Well, even if you do, you are up to myriad of other issues.
The progressing general business unfriendliness of the West will not go anywhere. If it does not go, the situation will not change even if you put 1000000% tariff on Chinese goods.
I myself been working on setting up a small knock down kit assembly factory 6 years ago in Richmond, Canada. It was a nightmare. We also attempted going across the border to Washington with same results.
If doing even something as simple is that is a guaranteed to fail endeavour, than, what else you think you can do?
Trump just fought China with tariffs. That is not the answer and I don't think is one of the "obvious solutions" referenced. Let me put it this way...
Should we allow a factory in Indiana to avoid environmental regulation if they just pay a 30% tariff? Is it ok to have a 5% mortality rate at a factory in Alabama if they pay a 60% tariff? Should U.S. companies be allowed to just pay fees to become exempt from FDA/EPA/OSHA/etc. rules?
I know some will argue that it is the case in the U.S. A mining company can break the rules, kill a dozen workers, then pay a million dollar fine and go back to business as usual.
But we don't investigate, we don't fine, we don't punish in any way foreign companies that don't follow U.S. environment/labor/safety rules. We open the door and put their products on the shelf right next to U.S. products. The answer is not to levy a tariff to make them price-neutral. The answer is to ban them just like we should ban U.S.-made products that don't follow the rules.
If a company can pass inspection and certify that they meet U.S. rules the same as U.S. manufacturers, and still have a price advantage, I say let them clobber U.S. competition. But the U.S. company gets regulator inspections as part of their taxes. Foreign companies have to pay for U.S.-recognized inspectors on their own dime.

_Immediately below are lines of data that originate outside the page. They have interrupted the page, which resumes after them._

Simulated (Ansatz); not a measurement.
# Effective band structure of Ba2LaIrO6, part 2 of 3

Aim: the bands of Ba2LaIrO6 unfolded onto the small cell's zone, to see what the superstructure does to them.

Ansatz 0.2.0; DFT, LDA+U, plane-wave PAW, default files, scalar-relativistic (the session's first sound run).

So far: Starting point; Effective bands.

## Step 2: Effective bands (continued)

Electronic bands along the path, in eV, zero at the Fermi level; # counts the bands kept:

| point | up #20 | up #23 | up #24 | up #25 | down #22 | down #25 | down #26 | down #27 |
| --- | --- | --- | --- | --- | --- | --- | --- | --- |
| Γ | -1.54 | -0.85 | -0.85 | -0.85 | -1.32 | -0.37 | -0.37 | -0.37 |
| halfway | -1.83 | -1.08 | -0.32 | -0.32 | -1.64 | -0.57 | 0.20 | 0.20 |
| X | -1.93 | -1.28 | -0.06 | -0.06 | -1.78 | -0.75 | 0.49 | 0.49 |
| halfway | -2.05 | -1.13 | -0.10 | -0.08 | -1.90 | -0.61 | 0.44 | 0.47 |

Same thing for U.S. soy farmers selling into China or Norway. They should have to meet the standards of those countries and pay for the inspections that prove it.
Should smaller countries just close their borders if they don't have a large enough economy to support compliance with ~200 other countries requirements?
Even now I know factories that only export to the EU, or only ship to America because supporting 2 sets of complex regulatory compliance requirements isn't manageable given their team size.
> Should we allow a factory in Indiana to avoid environmental regulation if they just pay a 30% tariff?
There are problems that tariffs are a solution to, like currency manipulation. Lack of environmental rules is not really one of those problems.
> The answer is to ban them just like we should ban U.S.-made products that don't follow the rules.
The real problem is that there are two problems, which currently sort of cancel out.
The first problem is that the existing rules in the US are effective but prohibitively burdensome. The second problem is that the same rules don't apply to China. Businesses solve the first problem by invoking the second.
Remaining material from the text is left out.